Miyamoto Wants Gamers To Give The Wii U More Time
It's been a rough road for the Wii U since its launch in November 2012. Starting with the reveal of their latest living room hardware, Nintendo's communication strategy has bred confusion. The company has failed to penetrate the casual market, which was a segment that contributed much to the success of the Wii. Sales of the new console have been tragically low, and the company's financial position has deteriorated to the point where CEO Satoru Iwata has hinted at stepping down should the company not reach the ambitious goal of a 100 billion yen operating profit in the next fiscal year.
In an interview with CNN, famed creator of iconic characters Mario, Zelda, and more, Shigeru Miyamoto, spoke about the challenges facing the Wii U. Specifically, he identified making the platform more stable and convenient. He did not, however, talk about the most pressing issue facing the Wii U: games.
Recently, Game Informer reported that Battlefield 4 will not be making an appearance on the Wii U. This follows the significant loss of Rayman Legends as a timed exclusive. Ubisoft decided to delay the game until the fall to maximize reach with a simultaneous multi platform release. We also know that Deep Silver's upcoming Saints Row 4 and Metro: Last Light will be skipping the Wii U. Even the titles that Nintendo does have coming, like their own Pikmin 3 and two exclusives from Platinum Games (Wonderful 101 and Bayonetta 2), are still without release dates.

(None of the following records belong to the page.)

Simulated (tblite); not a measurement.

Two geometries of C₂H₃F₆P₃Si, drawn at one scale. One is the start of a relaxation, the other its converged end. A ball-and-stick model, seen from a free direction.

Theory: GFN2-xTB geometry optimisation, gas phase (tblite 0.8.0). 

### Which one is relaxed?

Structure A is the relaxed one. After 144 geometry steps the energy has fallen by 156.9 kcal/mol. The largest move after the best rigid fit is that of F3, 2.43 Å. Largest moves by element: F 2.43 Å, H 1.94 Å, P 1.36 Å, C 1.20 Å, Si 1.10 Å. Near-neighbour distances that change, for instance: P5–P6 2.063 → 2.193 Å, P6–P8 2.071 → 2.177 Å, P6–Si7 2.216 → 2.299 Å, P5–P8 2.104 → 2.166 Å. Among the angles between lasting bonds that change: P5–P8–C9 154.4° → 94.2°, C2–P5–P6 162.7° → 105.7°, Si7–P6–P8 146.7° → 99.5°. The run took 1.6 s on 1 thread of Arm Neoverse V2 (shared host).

Miyamoto is hopeful that consumers will warm up to the Wii U. In particular, he identified the change in perception of the DS, which met much skepticism early on. Unlike the DS, which had a steady flow of unique experiences only possible on that device, Nintendo has failed to cultivate and maintain third-party support for their home consoles. Additionally, he put much weight in the Wii U's non-gaming functions (like Netflix, which is on nearly every other living room device) and the vibrant Miiverse communities. Whether these features will be enough to convert the multitude of non-traditional consumers that purchased the Wii into long-term Nintendo customers remains to be seen.